Most of the real issues have been chewed to a fine pulp by now. Of course, Kaepernick had the right to do what he did and say what he said. Of course, any disciplinary action the NFL takes will be such an egregious violation of Kaepernick’s rights that Roger Goodell likely will find himself crossways with the ACLU, which he does not need at this point. Of course, virtually anything you hear on sports radio will be worthless. Of course, there is a stunning hypocrisy between the calls for athletes to “step up” on important issues and what happens to them when they actually do. Of course, race is a deep and abiding factor in what’s happened to Kaepernick—and, before him, to Gabby Douglas—because it is a deep and abiding factor in the country’s politics, although the country would rather not mention it that often lest it disturb the horses. This always has been the case, even with the national anthem. As it happens, Key’s third verse, which is never sung and never referred to, expressly condemns runaway slaves who fought for the British in exchange for their freedom.

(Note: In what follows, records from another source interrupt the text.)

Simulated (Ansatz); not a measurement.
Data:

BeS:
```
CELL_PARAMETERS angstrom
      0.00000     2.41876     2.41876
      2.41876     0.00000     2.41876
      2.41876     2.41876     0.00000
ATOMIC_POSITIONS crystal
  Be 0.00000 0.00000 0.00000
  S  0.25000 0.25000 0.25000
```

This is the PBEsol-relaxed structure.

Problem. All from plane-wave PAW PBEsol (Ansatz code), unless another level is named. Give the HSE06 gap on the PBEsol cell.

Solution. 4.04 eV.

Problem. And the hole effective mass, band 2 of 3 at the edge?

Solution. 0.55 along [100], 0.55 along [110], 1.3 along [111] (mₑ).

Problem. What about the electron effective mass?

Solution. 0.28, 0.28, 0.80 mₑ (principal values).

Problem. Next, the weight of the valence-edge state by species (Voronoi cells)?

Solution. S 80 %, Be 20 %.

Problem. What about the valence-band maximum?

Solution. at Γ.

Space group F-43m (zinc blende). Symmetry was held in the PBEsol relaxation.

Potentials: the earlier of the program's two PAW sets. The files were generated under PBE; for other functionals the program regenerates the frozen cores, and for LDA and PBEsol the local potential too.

And, of course, most of the huffing and blowing is completely beside the point. The members of the American military have enough problems these days without being dragged in as clubs to beat up on athletes who step out of line. In my experience, weaponized grief and anger at home have cost more lives, and have proven to be a far greater danger to my freedom as an American than the Viet Cong ever did or were. Patriotism has to be a strong, flexible thing. The more rigid it becomes, the more false it will be. It has nothing to do with songs or flags, or even one particular group of public employees who happen to be wearing uniforms. (On June 12, 1963, in Jackson, Mississippi, one WWII veteran named Byron De La Beckwith shot and killed another WWII veteran named Medgar Evers from ambush. In the second before Beckwith pulled that trigger, which one of them was a patriot?) It has to live and breathe with the times as they pass, or it’s simply dumbshow for rubes and the chickenhawks. Defining patriotism through a flag or a song—and, worse, believing that everyone should do so—is to exchange true patriotism for tinhorn vaudeville. If you’re going to be a multimillionaire celebrity who wants to point out that America is a dystopian moonscape of crime and violence, you better damn well be running for president when you do it.

On Sunday, Kaepernick expanded on what he’d said before and pronounced himself ready to stand the gaff all season, if need be. He made a strong and articulate defense of his position, which I hope remains the case until it outlasts the faux-patriots and flag-waving hot-takerz who are making a meal of him at the moment. After all, it’s just a song. It isn’t even a hymn, and people are disrespectful of hymns in the houses of the Lord all the time without the punditocracy going to DEFCON 1. It’s a poem set to the music of drunken good fellowship and, perhaps, that’s the way it should remain. When it’s all over, I hope Kaepernick sits back with a long glass of fine wine and looks back at the craziness with a gentleman’s gentle eye. Anacreon would approve.